Teleport Auth Server rejecting all session recordings

Teleport version: 4.4.6

My single teleport auth/proxy/node server is being killed by a torrential inflow of incorrect session recordings. The docker logs look like this:

WARN [AUTH]      Rejecting session recording from 7d2e19cd-515a-4de2-801b-6b08c111bf89: server ID 834afe58-6256-4fc0-992b-7c75500f6316 not valid. System may be under attack, a node is attempting to submit events for an identity other than its own. auth/apiserver.go:1981
WARN [AUTH]      Rejecting session recording from 7d2e19cd-515a-4de2-801b-6b08c111bf89: server ID 02d82ef1-2b94-403d-a9f9-fd7f9aaa1968 not valid. System may be under attack, a node is attempting to submit events for an identity other than its own. auth/apiserver.go:1981
WARN [AUTH]      Rejecting session recording from 7d2e19cd-515a-4de2-801b-6b08c111bf89: server ID 1be4a891-78bc-49bd-aa1e-84bfaa9dafd9 not valid. System may be under attack, a node is attempting to submit events for an identity other than its own. auth/apiserver.go:1981
WARN [AUTH]      Rejecting session recording from 7d2e19cd-515a-4de2-801b-6b08c111bf89: server ID 834afe58-6256-4fc0-992b-7c75500f6316 not valid. System may be under attack, a node is attempting to submit events for an identity other than its own. auth/apiserver.go:1981

At hundreds of logs per minute.

I’m running the teleport server as an EC2 instance behind an internal load balancer, which I’m aware isn’t a great setup. In my teleport.yaml I’ve set:

proxy_service:
  enabled: "yes"
  listen_addr: 0.0.0.0:3023
  web_listen_addr: 0.0.0.0:3080
  tunnel_listen_addr: 0.0.0.0:3024
  public_addr: <private-ip>:3080

Which I’m not too happy about (I’d much prefer to set the actual DNS name instead of the private IP), but it’s a “legacy” system and I’m not in the position to go changing that easily.

Any ideas if there is a workaround for the session recording rejection logs? To be fair, I don’t really want to keep the session recordings (or even make them), but some research hasn’t shown me a way to disable making/storing them.

some related online duckduckgo’ings:

Hi Sam

If you really want to disable session recording completely, you can set this in your /etc/teleport.yaml on the auth server and restart:

auth_service:
  session_recording: none

As to why this error is happening, I’m not entirely sure - has this always been the case, or did it just start recently? Did you upgrade or change anything?

Thanks
Gus

Hi Gus,

Thanks for your response! Teleport immediately gave me an error that I should use off instead of none for the session_recording value, fyi. However, setting it to off still results in many thousand of session recording rejection logs. Maybe the nodes need to be reinitialized/re-added to the pool to stop this from happening?

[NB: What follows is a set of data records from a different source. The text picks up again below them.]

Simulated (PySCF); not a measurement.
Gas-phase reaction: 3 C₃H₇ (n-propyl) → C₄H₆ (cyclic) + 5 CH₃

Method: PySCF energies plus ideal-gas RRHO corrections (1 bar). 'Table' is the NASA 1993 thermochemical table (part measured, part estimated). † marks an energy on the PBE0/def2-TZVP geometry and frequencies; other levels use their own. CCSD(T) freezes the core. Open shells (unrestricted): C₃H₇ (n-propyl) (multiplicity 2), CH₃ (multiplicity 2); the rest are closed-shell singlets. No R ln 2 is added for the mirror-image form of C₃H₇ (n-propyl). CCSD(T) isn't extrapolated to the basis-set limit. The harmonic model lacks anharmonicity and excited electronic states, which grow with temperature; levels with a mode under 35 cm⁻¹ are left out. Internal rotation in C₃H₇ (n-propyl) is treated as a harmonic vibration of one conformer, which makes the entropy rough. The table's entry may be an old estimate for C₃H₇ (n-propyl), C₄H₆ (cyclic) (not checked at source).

Some more background on the situation:

  • About 3 months ago we upgrade from teleport 4.2.7 (I think) to 4.3.5;
  • Right after the upgrade, I tested the webinterface by logging in, teleporting to a node, and running some basic commands (ls, cd, etc);
  • Upon logging out from the node and checking the auth-server logs, I noticed this problem.
  • We ran it for 3 months with occasional failure, which isn’t a huge deal in our case, and I could just restart the docker-compose setup easily.
  • 2 weeks ago I upgraded our auth server and all nodes to 4.4.6 (I tried 5.0.2 but that had other issues relating to DNS that I couldn’t resolve) hoping it would stop this error.
  • It didn’t.

Hey Sam,

If you’ve got the time to chat, we’d like to dig deeper over a Zoom call. Please send me an email: evan@goteleport.com

Hi,

I’ve emailed you.

After our research today I went ahead and locked down the teleport auth-server ec2 instance inbounds traffic ports using the security groups, allowing only port 22 from my own IP, and that did stop the inflow of recording uploads. Tomorrow I will add back IPs 1 by 1 to find out which server is incorrectly trying to upload, but I can already spoiler that it’s multiple servers in multiple regions. Fun times.

What are the minimum viable open ports (in security group terms) to run teleport with? I’ve now got loadbalancer 443 mapped to 3080, and 3080 open on the teleport server for the loadbalancer only, 22 for my IP, and 3022-3025 for my IP only. Do I need more IPs for 3022-3025? I think I do looking at Running Teleport on AWS

Okay, I’ve found the (approximate) problem and the workaround. Somehow some nodes in my cluster had an outdated server_id in /var/lib/teleport, I think, and the workaround solution is just to run something like this on all nodes:

rm -rf /var/lib/teleport/*
chown -r user:user /var/lib/teleport
service restart teleport

Which completely resets the teleport configuration for the node.
My guess is that the teleport auth-server rebooting may have caused this in the first place, as - and this is just my assumption - the IP of the auth-server never changed, but somehow restarting the docker container did change the auth-server server_id.